The Roles of Water in Earth's Surface Processes

Earth is often called the water planet because of the abundance of liquid water on its surface and because water’s unique combination of physical and chemical properties is central to the earth’s dynamics. These properties include water’s exceptional capacity to absorb, store, and release large amounts of energy as it changes state; to transmit sunlight; to expand upon freezing; to dissolve and transport many materials; and to lower the viscosities and freezing points of the material when mixed with fluid rocks in the mantle. Each of these properties plays a role in how water affects other earth systems (e.g., ice expansion contributes to rock erosion, ocean thermal capacity contributes to moderating temperature variations). 

Biogeology: How do living organisms alter Earth’s processes and structures?

Evolution, including the emergence and extinction of species, is a natural and ongoing process that is shaped by Earth’s dynamic processes. The properties and conditions of the earth and its atmosphere affect the environments and conditions within which life emerged and evolved—for example, the range of frequencies of light that penetrate the atmosphere to the earth’s surface. Organisms continually evolve to new and often more complex forms as they adapt to new environments. The evolution and proliferation of living things have changed the makeup of Earth’s geosphere, hydrosphere, and atmosphere over geological time. Plants, algae, and microorganisms produced most of the oxygen (i.e., the O2) in the atmosphere through photosynthesis, and they enabled the formation of fossil fuels and types of sedimentary rocks. Microbes also changed the chemistry of Earth’s surface, and they continue to play a critical role in nutrient cycling (e.g., of nitrogen) in most ecosystems.
 

Natural Hazards: How do natural hazards affect individuals and societies?

Natural processes can cause sudden or gradual changes to Earth’s systems, some of which may adversely affect humans. Through observations and knowledge of historical events, people know where certain of these hazards—such as earthquakes, tsunamis, volcanic eruptions, severe weather, floods, and coastal erosion—are likely to occur. Understanding these kinds of hazards helps us to prepare for and respond to them.

While humans cannot eliminate natural hazards, they can take steps to reduce their impacts. For example, loss of life and economic costs have been greatly reduced by improving construction, developing warning systems, identifying and avoiding high-risk locations, and increasing community preparedness and response capability.

Global Climate Change: How do people model and predict the effects of human activities on Earth’s climate?

Global climate change, shown to be driven by both natural phenomena and by human activities, could have large consequences for all of Earth’s surface systems, including the
biosphere (see ESS3.C for a general discussion of climate). Humans are now so numerous and resource-dependent that their activities affect every part of the environment, from outer space and the stratosphere to the deepest ocean. However, by using science-based predictive models, humans can anticipate long-term change more effectively than ever before and plan accordingly.
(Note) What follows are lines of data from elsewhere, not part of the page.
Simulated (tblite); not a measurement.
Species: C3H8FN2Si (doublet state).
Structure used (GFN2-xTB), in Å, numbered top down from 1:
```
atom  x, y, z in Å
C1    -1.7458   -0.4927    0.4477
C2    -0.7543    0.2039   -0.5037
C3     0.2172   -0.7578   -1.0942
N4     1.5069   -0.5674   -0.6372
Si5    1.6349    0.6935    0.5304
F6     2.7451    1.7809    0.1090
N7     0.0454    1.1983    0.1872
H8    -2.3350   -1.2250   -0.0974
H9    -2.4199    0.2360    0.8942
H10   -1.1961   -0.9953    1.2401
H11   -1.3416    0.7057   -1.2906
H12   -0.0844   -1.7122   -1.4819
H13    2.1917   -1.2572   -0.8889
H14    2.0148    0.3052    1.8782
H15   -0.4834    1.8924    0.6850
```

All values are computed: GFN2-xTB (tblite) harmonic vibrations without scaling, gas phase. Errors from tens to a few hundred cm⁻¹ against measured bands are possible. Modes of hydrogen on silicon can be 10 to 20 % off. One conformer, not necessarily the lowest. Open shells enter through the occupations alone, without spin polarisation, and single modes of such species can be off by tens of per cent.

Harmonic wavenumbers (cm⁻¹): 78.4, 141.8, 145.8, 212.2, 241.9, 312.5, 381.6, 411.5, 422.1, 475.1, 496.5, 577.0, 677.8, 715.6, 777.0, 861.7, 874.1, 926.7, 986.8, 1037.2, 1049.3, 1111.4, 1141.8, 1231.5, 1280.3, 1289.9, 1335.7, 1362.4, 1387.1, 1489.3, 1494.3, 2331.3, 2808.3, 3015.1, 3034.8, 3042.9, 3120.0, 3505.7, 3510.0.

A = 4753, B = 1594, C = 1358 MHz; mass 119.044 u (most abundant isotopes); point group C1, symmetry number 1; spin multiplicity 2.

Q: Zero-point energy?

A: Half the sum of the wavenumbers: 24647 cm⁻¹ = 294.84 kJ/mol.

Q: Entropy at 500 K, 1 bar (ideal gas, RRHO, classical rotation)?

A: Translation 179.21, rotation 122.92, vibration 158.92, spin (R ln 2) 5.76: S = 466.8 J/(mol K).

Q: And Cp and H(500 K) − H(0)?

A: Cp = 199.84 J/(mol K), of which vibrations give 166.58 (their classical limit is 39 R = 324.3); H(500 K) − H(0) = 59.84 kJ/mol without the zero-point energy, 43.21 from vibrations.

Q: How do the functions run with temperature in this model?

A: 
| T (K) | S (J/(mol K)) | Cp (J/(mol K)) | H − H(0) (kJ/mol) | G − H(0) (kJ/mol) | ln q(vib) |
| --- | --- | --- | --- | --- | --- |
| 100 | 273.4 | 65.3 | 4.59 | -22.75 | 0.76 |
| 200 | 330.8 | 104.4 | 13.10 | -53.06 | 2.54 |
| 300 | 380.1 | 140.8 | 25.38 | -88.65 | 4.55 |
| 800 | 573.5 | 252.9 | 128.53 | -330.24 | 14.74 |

Global changes usually happen too slowly for individuals to recognize, but accumulated human knowledge, together with further scientific research, can help people learn more about these challenges and guide their responses. For example, there are historical records of weather conditions and of the times when plants bloom, animals give birth or migrate, and lakes and rivers freeze and thaw. And scientists can deduce long-past climate conditions from such sources as fossils, pollen grains found in sediments, and isotope ratios in samples of ancient materials.